Tuesday, February 07, 2006

Arrival

Tuesday, Feb. 7

It feels as though I have never left. Everything is the same here in Arusha, including the dry heat. This will be a kind of sub-theme running through all that I see and experience this trip. Already I have heard comments like, do you know the snow cap on top of Mt. Kilimanjaro has melted; and so many cattle are dying because there is no water and people cannot even afford to buy them.

This is my fourth visit to Tanzania in the past eight years. People Marian and I have gotten to know here feel like ‘our African family’. Last night, after quickly making it through customs at the airport by giving the agent a pocket knife I had brought exactly for this purpose, I opted to take a taxi for the 55 km. ride into Arusha rather than the Impala Hotel shuttle bus. The wait for safari-goers to find their luggage was something I did not want to endure after spending nearly 24 hours getting here. So I bargained with the taxi drivers outside the terminal who converged on me making offers. Thirty dollars mama; okay twenty dollars. No, thanks, I can take the shuttle bus for ten. Finally, here is my taxi mama, I will take you for fifteen dollars. The driver was nice, his white car was clean, and most of all, I felt very safe, so I knew I would pay him twenty dollars even before he dropped me off at the front door of the New Safari Hotel.

Thankfully, there was room inside and the woman at the desk remembered me from our visit last year (“And where is your friend?”). Yes, she could give me the special rate I requested of $55.00 U.S. rather than the usual $75.00. I was shown to room 312 overlooking the back parking lot/courtyard and India Rd. The room was not air conditioned but the window had a screen on it and there was a fan. Everything was spotless, the was mattress firm, the towels white and plush, and there were four or five stations on T.V. to choose from as I got ready for bed. As a British soccer (football, here) game played in the background, I decided to do very little since I would move across the street to the Lutheran Center in the morning. I ate some crackers I had saved from the plane and drank the small bottle of water that had been provided, remembering to leave enough to brush my teeth in the morning. I was restless and did not sleep much but it didn’t matter.
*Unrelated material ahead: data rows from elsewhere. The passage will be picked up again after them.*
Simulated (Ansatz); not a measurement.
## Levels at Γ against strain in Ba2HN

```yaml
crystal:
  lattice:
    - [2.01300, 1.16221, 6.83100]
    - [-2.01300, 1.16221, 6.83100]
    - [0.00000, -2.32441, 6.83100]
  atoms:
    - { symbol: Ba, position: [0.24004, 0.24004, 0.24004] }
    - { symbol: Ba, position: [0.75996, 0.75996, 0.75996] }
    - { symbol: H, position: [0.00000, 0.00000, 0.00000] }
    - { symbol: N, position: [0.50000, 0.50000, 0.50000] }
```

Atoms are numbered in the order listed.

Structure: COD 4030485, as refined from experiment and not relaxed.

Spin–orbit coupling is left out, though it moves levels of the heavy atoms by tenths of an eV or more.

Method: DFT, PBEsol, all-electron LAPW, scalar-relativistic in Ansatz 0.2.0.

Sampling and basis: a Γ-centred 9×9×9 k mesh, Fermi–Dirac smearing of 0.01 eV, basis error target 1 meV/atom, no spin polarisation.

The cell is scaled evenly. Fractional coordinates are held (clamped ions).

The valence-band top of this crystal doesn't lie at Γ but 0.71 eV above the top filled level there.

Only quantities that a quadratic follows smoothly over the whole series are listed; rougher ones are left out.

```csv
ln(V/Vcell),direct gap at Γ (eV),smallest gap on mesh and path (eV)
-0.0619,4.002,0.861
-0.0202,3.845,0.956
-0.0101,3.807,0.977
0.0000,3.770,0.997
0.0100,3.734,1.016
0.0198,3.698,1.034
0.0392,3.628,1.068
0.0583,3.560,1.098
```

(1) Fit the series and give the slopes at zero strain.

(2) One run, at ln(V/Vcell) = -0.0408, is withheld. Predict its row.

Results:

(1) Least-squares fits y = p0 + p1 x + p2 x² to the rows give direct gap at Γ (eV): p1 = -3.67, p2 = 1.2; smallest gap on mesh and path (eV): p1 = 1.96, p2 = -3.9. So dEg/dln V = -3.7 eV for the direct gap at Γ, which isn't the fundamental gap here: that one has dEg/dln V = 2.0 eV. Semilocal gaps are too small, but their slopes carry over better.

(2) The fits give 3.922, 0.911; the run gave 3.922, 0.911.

I heard the Muslim call to prayer just before 5:00 a.m. then turned the fan off so I could hear the birds getting up, too, making different sounds than the ones I was used to hearing in Ottawa in the summer. After a hot shower, I walked down to the dining room and chose a hard boiled egg, two beef sausages (more like small hot dogs), whole wheat bread that I toasted, and was brought coffee with the traditional steamed milk, as it is served here. It’s like having a latte only without the froth. I spotted a bureau de charge across the parking lot and wandered over when I was finished to get some U.S. dollars changed into Tanzanian Shillings. The exchange was about the same as it was a year ago – 177 shillings to the dollar which meant I would be able to stretch my budget a bit farther during my seven week visit.

After paying for my room at the front desk, I arranged to have Samwel, the hotel porter, help carry my things across the road in two trips, then up the stairs to my room. My duffle bag weighed a ton and the solar oven I brought along was in a big awkward box. I gladly gave him two thousand shillings (about 2 dollars) and thanked him for his work. I looked forward to getting settled into what would be my Arusha home base during my stay.